Git - The Next Filesystem

August 06, 2010

Not too long ago, Google released their cloud storage service called Google Storage. GS includes a REST API and looks remarkably similar to Amazon S3. In fact, one of the options is to use the same S3 syntax to access GS.

While principal use is designed to be developers, this presents several questions. What sort of file system are we moving towards? What’s the difference between storing files locally and in the cloud? How will the interface differ? What place will REST have? How will access, updates, and changes work across multiple devices?

This sounds awfully like Git.

There are problems with Git. Most especially, its command syntax is obfuscated at best. It is completely unusable to the average user. But the general consideration of a DAG with versioning works very well for storage.

Consider: A file system on a box is a strict hierarchy of folders, subfolders, and files. But the perception of the average user of the items they touch inside a computer is removing itself rapidly from this construct. We think of songs and photos now, not mp3s and jpgs. Developers still care, but only insofar as control and collaboration are required. That’s how version control came to be.

Gmail, Gmail conversations, and Gmail tags were a big step away from the filesystem. Gmail moved everyone away from Outlook or the horrible equivalent and towards a simple web interface to email. The email is the important thing rather than the Inbox, .pst files, and the application itself. Rarely does an email stand on its own, and Gmail conversations moved from single emails to email threads, a perfectly sensible structure. Lastly, tags took email away from folders.

A friend of mine just finished moving from Mail.app to full use of Gmail through the web. He’s an outlier; a power user with over 10 gmail-based accounts, tons of folders, and loads of shared calendars. He was using Mail.app to manage the multiple accounts based on a folder based structure. Each email went into one particular folder. Now, he’s using tags to do basically the same thing. It was a bit of a mind shift, because it requires using multiple tags, but it’s far more flexible since emails can be tagged as many times as there are tags.

More and more, users don’t care where their data lives or how it gets there. What they do care about is how seamless it is to access, that it syncs appropriately across all sorts of devices, that if there are different versions, they can update, modify and such. Which brings us back to Git. Like many things, the simplicity of the system is the brilliance of it. A DAG is a very loose data structure, with a lack of cycles and direction as it’s only real strictures.

From a user’s perspective, three things matter: users, buckets, and data. Users represent the owners of data and provide namespacing for any uniqueness conflicts. Buckets are simply places to put data. Data is any set of bytes, representing.. anything. With this simplicity, it’s possible to build any hierarchy, multiple hierarchies, unique sets, etc.
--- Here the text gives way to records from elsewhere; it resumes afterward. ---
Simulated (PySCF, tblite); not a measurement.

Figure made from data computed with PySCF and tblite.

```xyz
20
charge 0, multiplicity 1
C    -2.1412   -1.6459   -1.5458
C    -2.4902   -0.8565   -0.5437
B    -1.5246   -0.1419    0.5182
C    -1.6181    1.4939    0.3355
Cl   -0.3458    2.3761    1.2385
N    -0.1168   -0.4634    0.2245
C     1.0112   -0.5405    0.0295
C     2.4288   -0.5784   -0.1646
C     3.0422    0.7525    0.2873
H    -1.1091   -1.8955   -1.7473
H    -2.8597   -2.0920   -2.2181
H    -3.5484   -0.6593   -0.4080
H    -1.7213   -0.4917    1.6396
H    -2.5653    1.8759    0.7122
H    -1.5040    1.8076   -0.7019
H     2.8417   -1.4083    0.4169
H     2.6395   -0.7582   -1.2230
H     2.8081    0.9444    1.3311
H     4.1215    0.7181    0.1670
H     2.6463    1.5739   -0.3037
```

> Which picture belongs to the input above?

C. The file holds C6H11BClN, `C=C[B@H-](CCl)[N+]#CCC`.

Clearly I’m oversimplifying the problems of representing data from bytes, especially the problem of byte structure. Text and formatting is stored many different ways, which is different from AAU compression, which is different from the PNG format. But at some point, all of these data access and control services are going to converge. S3 storage, Google Storage, Dropbox, Github, Git, GMail conversations and tags, and Apple’s Time Machine backup are all early examples and variations on a common theme. Users care about data regardless of what machine they’re on, where they are, how they access it and how it gets modified. There’s a lot of complexity under the covers to make things simple. Git is a really good start.